Spanish Pork Chops with Chorizo Corn Stuffing and
Adapted From: Food Network


Ingredients

Spanish Pork Chops with Chorizo Corn Stuffing and

4 Pork Chops (thick-cut; boneless)

Salt (to taste)

Pepper (to taste)

3 Tbs Olive Oil (extra virgin)

2 Tbs Butter

2 Tbs Flour

1 cup Red Wine (dry; about 1/4 of a bottle)

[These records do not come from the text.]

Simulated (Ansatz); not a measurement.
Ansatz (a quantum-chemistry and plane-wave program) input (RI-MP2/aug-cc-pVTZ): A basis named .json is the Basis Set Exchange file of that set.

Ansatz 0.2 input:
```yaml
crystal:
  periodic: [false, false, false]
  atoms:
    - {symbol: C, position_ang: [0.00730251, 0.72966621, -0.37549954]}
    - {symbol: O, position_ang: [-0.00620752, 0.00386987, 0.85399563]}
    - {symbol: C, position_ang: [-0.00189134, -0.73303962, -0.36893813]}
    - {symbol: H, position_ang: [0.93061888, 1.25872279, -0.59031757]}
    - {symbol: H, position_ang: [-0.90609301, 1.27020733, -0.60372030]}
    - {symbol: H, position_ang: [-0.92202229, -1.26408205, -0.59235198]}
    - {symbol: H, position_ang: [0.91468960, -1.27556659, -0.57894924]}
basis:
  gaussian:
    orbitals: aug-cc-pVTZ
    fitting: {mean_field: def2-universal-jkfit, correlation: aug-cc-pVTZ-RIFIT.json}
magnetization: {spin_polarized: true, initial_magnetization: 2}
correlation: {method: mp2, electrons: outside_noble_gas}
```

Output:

1/2 cup Black Cherry Perserves

2 cup Beef Broth

1/2 pound Chorizo (chopped)

2 stalk Celery (chopped)

1 Onion (chopped)

1 Red Pepper (chopped)

2 clove Garlic (chopped)

4 Corn Muffins (crumbled)

1 tsp Paprika

2 Tbs Thyme (fresh; 4-5 sprigs)

Handfu Parsley (fresh; chopped)


Directions

Pork Chops:
Preheat oven to 350°
Heat a skillet over medium high heat.
Season pork chops with salt and pepper.
Add 2 Tbs Olive Oil to the pan.
Add the chops and caramelize the meat, 2 minutes on each side.
Transfer the meat to a shet pan and place in the oven to finish cooking through, 12-15 minutes.
While pork chops are cooking, start stuffing first, then gravy.

Gravy:
Using the same pan used to brown pork chops, heat skillet over medium heat.
Add butter to the skillet.
Add flour to butter and cook 1 minute.
Whisk wine into pan and reduce 1 minute.
Whisk in preserves and 1 cup of beef broth.
Season with salt and pepper and let gravy thicken over low heat.

Stuffing:
Heat a medium nonstick skillet over medium high heat with 1 Tbs olive oil.
When oil smokes, add chorizo and brown, about 2 minutes.
Add celery, onions, peppers, garlic, and season with salt and pepper.
Cook 5 minutes.
Crumble muffins into the skillet and combine with vegetables.
Dampen the stuffing with remaining 1 cup of beef broth.
Add paprika and thyme.
Reduce heat to low and keep warm until ready to serve.

When pork is finished, remove meat from oven and whisk the drippings into the Gravy.
Pile stuffing on plates.
Place chops alongside the stuffing.
Ladle gravy over both the stuffing and the pork.
Scatter parsley over meat and stuffing.
Enjoy!


Katie Dishes - So-So

I really enjoyed the cherry-rioja gravy with this. It was excellent. However, I wasn't a fan of the chorizo cornbread stuffing. I'm not sure if that's because the cornbread I used was too dry, or if it was just an unexpected flavor.

I'd consider trying it again...but didn't love it the first go round.